The New Liberals of the late nineteenth century showed just how painlessly the
notion of ‘protection’ can be broadened. Will people feel secure if they are destitute
and have no job? Are contracts really respected if the rich invade the security of
the poor? Once you have the state, a consistent free-market anarchist could argue,
how do you stop it from expanding? (For more on Nozick see Chapter 4.)

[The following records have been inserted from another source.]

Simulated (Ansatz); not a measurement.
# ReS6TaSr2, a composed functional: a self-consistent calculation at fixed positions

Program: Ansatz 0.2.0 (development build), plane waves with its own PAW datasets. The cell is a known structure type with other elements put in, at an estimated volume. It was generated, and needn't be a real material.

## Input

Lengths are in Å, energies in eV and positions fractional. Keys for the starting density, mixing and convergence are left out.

Pressures to conform can only really be successful when everyone is, broadly
speaking, in the same boat and can change places. There has to be a sense of common
interest – freedom and equality– and if we begin with an order in which possessive
individualism has divided society, how do we move to a condition of equality
without regulation and compulsion, and even – horror of horrors – a role for
government? Indeed, Marshall argues that ‘anarcho-capitalists’ should not be called
anarchists at all (1993: 565).

Anti-capitalist anarchists: Proudhon, Bakunin and Kropotkin


Proudhon (1809–65) was certainly a socialist, although he objected to communism
on the grounds that it subordinates the individual to the collectivity (Marshall, 1993:
238). It is the unequal distribution of property that creates disorder, but the answer,
as he saw it, was ‘mutualism’ – a system that avoided the vices of both private
property and collective ownership, and was based upon exchange and credit.
Exchange would occur through associations that calculated the necessary labour
time involved in a product. People could start businesses by borrowing from a
mutual credit bank, and this economic reorganisation would make the state
redundant. In Proudhon’s view, parliamentary democracy is futile and
counterproductive – ‘Universal suffrage is counter revolution’ is one of his many
celebrated dictums (Marshall, 1993: 244).